Full test suite green: 158/158 (153 baseline + 5 new). Existing test_chain_and_framework.py covers backward compat — passes unchanged.

Live smoke tests verified pre-PR:

  • episteme chain recover --help renders all flags
  • --mode=selective returns exit 2 with named-dependency message pointing at Component 5
  • --mode=migrate returns exit 2 with named-dependency message pointing at CP-TEMPORAL-INTEGRITY-EXPANSION-01

What's deferred (named dependencies)

  • Component 5 (selective recovery — windowed-rebuild algorithm). Substantial algorithmic work; deserves a focused Event of its own. Stub ships now so the CLI surface is stable.
  • Component 4 (migrate — schema-migration forward-walk). Hard dependency on CP-TEMPORAL-INTEGRITY-EXPANSION-01 (Cognitive Arm A) — the migration walker needs the supersede-with-history infrastructure. Stub ships now so the CLI surface is stable.

Both deferrals are explicitly named in the spec doc + in the stub messages. Operators see the deferral structure rather than a hidden absence.

Threat-model gaps (out of scope; named for honesty)

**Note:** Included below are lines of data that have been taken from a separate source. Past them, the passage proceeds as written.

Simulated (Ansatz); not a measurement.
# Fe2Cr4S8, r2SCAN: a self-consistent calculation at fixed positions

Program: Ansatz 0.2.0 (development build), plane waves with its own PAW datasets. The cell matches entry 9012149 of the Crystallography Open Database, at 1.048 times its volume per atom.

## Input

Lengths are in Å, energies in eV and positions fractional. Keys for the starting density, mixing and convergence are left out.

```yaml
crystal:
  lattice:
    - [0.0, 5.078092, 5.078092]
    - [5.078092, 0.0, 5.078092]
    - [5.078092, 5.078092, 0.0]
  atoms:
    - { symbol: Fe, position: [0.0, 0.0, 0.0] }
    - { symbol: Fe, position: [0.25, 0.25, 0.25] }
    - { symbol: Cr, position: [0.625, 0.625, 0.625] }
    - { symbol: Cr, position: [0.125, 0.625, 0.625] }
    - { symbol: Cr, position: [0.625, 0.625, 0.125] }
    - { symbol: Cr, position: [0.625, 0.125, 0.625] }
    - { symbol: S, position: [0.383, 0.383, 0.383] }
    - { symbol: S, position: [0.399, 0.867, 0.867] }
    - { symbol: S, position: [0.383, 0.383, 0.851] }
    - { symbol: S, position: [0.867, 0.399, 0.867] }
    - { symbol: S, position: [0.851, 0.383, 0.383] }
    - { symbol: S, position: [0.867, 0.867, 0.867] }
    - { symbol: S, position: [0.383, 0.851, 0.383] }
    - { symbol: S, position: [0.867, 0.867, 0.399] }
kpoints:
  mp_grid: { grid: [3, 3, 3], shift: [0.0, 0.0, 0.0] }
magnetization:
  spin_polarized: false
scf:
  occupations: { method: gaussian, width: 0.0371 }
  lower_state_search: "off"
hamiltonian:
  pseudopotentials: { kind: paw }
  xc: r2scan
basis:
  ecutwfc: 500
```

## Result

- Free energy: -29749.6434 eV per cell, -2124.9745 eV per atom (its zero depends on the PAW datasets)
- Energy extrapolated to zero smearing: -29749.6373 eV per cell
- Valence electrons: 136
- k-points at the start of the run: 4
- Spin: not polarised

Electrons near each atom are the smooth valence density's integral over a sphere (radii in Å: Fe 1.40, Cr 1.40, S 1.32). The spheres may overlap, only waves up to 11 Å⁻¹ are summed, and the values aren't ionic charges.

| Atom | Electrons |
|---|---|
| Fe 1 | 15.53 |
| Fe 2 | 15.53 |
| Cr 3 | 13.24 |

Per kernel/CHAIN_RECOVERY_PROTOCOL.md § Threat model:

  • Tail truncation (erase-most-recent without external attestation) — needs chain-head commitment to git or witness server. v1.2+ federation work.
  • Coordinated FS rewrite (file + head atomic rewrite) — needs cryptographic signing of chain rotations. v1.2+ federation work.
  • Multi-machine merge adjudication (selective picks one fork; doesn't decide which "wins") — multi-machine sync protocol is v1.2+ federation concern.

The recovery-attestation envelope is operator-attestation grade, not cryptographic-signature grade. Operator's --confirm string is auditable evidence of intent; not a tamper-proof signature. Mitigation against forged attestations is the same v1.2+ federation work.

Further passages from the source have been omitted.